Sarah Appleton and Philip Escott are seasoned filmmakers from features for DVD/Blu-ray releases to the longer form with The Found Footage Phenomenon.

The starting point here is Noughties horror though they are more than happy to dip into the 90s to set up a discussion or develop a point.

And there’s a lot to talk about with the millennium bug, J-Horror, the rise of the internet, torture porn, the French extreme and a few others.

With no chapter headings or real golden thread Generation Horror at times looks like a stream of consciousness punctuated with talking heads from all area’s directors, writers, journalists, academics so on and so forth.

As such there’s a deluge of information delivered that at times it becomes disorientating lacking any real sense of direction. There is clearly purpose though that gets muddled with the multitude of contributions.

The filmmakers do take a breather to focus on House of 1000 corpses for a touch longer. Then it’s back to the talking-head pinball.

The evolving social context of horror is well covered with the 9/11 attacks triggering a wave of paranoia while the internet could be used to further explore the extremes with relatively little bother from censors and the like.

Looking at the films discussed that turned into long running franchises e.g. Saw and Wrong Turn these are quite nasty disturbing pieces of work (Wrong Turn could be accused of demonising rural areas and folk) looking to push the mainstream. Final Destination is more a teen popcorn muncher series with inventive kills eschewing the lingering cruelty of Saw. With the European contingent of French extreme. Lars Von Trier and A Serbian Film the conclusion was that horror wasn’t worrying too much about playing safe at that time.
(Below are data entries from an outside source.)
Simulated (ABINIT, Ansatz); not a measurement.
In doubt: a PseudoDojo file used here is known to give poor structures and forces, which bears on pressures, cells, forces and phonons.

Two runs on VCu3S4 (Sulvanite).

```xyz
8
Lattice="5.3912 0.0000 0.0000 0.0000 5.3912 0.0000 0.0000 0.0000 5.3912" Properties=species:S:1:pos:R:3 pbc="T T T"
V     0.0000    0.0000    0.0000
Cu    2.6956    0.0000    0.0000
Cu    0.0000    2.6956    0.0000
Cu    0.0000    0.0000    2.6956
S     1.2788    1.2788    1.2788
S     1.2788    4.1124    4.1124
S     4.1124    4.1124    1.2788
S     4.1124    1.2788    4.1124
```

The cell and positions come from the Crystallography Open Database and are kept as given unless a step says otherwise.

But the box office must be addressed, and the aforementioned US films made money on screen and via home entertainment. There were also a lot of remakes with varying degrees of success and integrity.

Generation Horror is an exhaustive examination of a very specific period of horror that could itself be debated as to its importance: this is a very subjective area and long may that remain so.

Generation Terror had its world premiere at London Pigeon Shrine FrightFest, 26 August 2024.